Three Growth Plays Down But Not Out

Buying good growth stocks at reasonable prices can help set you up for some tremendous gains later on. It can be a great idea to invest in many of them, since it’s not always obvious which stock may surge in value. Nvidia, for example, was a top tech company a decade ago, but its recent surge, driven by growth opportunities in artificial intelligence, came virtually out of nowhere.

Growth stocks attract investors because they offer the potential for substantial capital appreciation as earnings expand faster than the broader economy. But growth stocks are also more volatile than value or dividend stocks. When sentiment shifts or expectations reset, growth stocks can decline sharply even as their businesses improve.

Three growth stocks that have declined this year—Netflix, Robinhood Markets, and Uber Technologies—illustrate this dynamic perfectly. Despite stock prices falling 10% to 16%, these companies continue generating strong revenue growth, expanding margins, and improving profitability. For investors with conviction in long-term business quality, declines in fundamentally strong companies create buying opportunities.

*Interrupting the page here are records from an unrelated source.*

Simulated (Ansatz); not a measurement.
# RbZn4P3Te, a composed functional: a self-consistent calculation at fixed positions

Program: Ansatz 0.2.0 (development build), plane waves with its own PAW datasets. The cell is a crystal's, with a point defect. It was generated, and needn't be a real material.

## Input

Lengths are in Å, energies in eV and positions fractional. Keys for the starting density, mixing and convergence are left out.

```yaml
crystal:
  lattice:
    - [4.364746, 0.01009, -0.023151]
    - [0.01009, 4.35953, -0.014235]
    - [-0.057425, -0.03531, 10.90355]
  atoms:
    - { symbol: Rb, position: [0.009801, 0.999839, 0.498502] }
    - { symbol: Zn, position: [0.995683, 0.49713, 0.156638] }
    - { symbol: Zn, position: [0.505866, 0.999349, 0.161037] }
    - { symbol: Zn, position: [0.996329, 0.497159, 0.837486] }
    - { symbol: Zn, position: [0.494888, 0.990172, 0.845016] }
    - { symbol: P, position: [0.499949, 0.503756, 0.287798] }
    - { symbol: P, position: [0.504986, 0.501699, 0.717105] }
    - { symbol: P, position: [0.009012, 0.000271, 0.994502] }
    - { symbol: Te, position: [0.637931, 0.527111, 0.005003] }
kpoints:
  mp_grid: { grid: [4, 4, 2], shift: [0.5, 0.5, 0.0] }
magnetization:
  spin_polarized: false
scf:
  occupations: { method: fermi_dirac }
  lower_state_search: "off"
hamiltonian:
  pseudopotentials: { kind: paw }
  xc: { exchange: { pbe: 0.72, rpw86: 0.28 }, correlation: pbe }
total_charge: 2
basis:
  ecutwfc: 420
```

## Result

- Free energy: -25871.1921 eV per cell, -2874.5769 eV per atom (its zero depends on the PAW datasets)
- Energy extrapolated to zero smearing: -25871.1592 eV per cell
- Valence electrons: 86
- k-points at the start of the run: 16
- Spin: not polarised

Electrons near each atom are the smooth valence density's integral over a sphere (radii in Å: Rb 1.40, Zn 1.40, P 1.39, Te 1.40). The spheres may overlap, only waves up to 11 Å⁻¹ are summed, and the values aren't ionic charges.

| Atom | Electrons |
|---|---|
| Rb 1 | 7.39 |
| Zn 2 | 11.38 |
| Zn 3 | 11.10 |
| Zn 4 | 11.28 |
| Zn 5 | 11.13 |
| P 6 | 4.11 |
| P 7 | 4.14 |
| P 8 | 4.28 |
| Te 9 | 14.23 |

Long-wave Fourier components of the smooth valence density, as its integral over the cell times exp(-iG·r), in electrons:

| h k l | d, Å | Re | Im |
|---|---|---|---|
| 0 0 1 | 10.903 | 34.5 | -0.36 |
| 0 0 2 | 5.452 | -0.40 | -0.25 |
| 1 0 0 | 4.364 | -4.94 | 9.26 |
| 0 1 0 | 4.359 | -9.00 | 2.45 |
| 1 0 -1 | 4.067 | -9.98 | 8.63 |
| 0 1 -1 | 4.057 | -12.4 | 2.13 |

Understanding Growth Investing

Growth investing focuses on companies whose earnings are expanding faster than the overall economy. If earnings grow 20% annually while GDP grows 2%, the gap between current and future earnings creates potential for substantial stock appreciation.

But growth stocks carry risk. High growth rates are often priced into stock valuations, leaving little room for disappointment. If a company misses growth targets or sentiment turns negative, the stock can decline sharply despite improving fundamentals. Growth investors must be comfortable with volatility in exchange for higher long-term return potential.

The stocks that outperform often diverge from consensus expectations—companies that are better than investors expect or improving faster than forecasts. When market sentiment turns pessimistic on a fundamentally sound business, the divergence between sentiment and reality creates opportunity.

The three growth stocks discussed here all trade well below their 52-week highs despite maintaining strong revenue growth and expanding profitability. For investors believing in long-term expansion narratives and able to tolerate near-term volatility, the combination of depressed stock prices and accelerating businesses creates attractive risk-reward.

Netflix Inc. (NFLX) trades around $78, down 16% this year and down significantly from its $134 52-week high. Shares of the streaming giant are currently at compelling valuations despite the company’s fundamentals remaining robust.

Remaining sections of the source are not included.